When Smith met me for an interview on his PR junket in Minneapolis during late
June, he mentioned he hadn’t filmed “Clerks” intending to
write a sequel.
“If you asked me in 1994 if I could ever conceive of a ‘Clerks II,’
I would’ve said, ‘No, man I think we said all we could possibly
say about working in a convenience store.’”
But things changed after shooting his fourth feature film, “Dogma,”
in 1999. “I kind of hit this place where I wanted to tell what it was
like for me to be in my thirties. Dante and Randall would be my proxies.”

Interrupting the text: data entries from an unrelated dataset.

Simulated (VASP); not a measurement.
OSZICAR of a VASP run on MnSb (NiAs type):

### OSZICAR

Smith in person seems a lot like many of the View Askewniverse characters. He
wears a loud black-and-red button-up sports shirt and a pair of shorts. He chain
smokes.
And, in fact, in both “Clerks” films, and in several of his others,
he plays the character Silent Bob, an aptly named street rogue who always holds
a cigarette and rarely says anything on screen except for an occasional late-film
epiphanic monologue.
But unlike Silent Bob, Smith is talkative. His words have the same casual, matter-of-fact
tone and unsparing wit as his film dialogue. This openness has earned him a
very loyal cult following.
“One
of the cool aesthetics about Kevin’s films, especially with ‘Clerks,’
is that people feel like they’ve discovered this thing that no one else
knows about and that makes them cool,” said Trevor Fehrman, an actor who
grew up in South St. Paul and appears in “Clerks II” as Elias, a
geeky Christian co-worker of Dante and Randall.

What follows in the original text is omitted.